Is it a coincidence that Spygate and Bountygate were both committed by Super Bowl champions? Why do NCAA recruiting violations only seem to occur at major BCS programs like USC, Ohio State and Auburn—and not at Coastal Carolina?
The answers to these questions could make for a provocative philosophical debate on the relationship of morality and success in the realm of professional sports, maybe even in society as a whole. Or we can just say that in the world of football, winning and breaking the rules aren't always mutually exclusive.
Football has become a win-at-all-costs game, and if you want to keep up with the pack you need to be prepared to massage the rules. The following is a list of suggestions for when honesty, integrity and the "right way" just aren't enough. Consider it the pocket sand of fantasy football draft strategies.

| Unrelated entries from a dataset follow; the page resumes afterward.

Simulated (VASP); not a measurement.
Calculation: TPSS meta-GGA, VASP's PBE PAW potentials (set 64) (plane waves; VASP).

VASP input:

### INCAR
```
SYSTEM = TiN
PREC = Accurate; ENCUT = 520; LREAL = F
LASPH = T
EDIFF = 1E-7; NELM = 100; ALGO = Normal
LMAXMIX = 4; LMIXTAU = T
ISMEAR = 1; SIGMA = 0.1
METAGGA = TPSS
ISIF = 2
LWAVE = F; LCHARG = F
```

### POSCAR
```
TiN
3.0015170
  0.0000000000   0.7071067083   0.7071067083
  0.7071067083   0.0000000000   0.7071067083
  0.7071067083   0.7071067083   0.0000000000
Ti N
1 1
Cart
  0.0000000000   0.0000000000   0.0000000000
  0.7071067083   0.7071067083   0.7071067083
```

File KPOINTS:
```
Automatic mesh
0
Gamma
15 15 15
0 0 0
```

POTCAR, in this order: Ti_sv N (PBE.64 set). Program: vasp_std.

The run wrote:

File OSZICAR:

1. Spreading Misinformation
The less your opponents know about your intentions, the better. This concept may seem simple—even obvious—but maximum success requires total commitment. The next few weeks of summer will increasingly lead to fantasy football conversations, and you should be selling as many untruths as possible.
Believe it or not, knocks exist against every player ("Arian Foster lost 40 percent of his offensive line. No thanks."). Make those negatives your public position for everyone you're targeting. Likewise, fall in love with the players you hate with the hope that someone else will reach for them ("Michael Turner was the sixth best running back last year!"). The name of the game is red herrings, and you want more than a Pup Named Scooby-Doo marathon.
As long as your information is valid and your resolve is firm, even the most false or misleading argument will be accepted.
For example, I've made it common knowledge that I can't wait to draft Aaron Rodgers with the fourth overall pick. When I unexpectedly take Ryan Mathews, the rest of the league will scramble to readjust the plans they've so carefully crafted all summer. (If anyone from my league is trolling here, this may just be part of an elaborate long con to convince you I'm not taking Rodgers.)
2. Honing Your Smack
Smack talk may not be an art, but it can be a weapon. Contrary to popular belief, the best smack talk isn't necessarily clever, funny or offensive. The best smack talk is well-informed.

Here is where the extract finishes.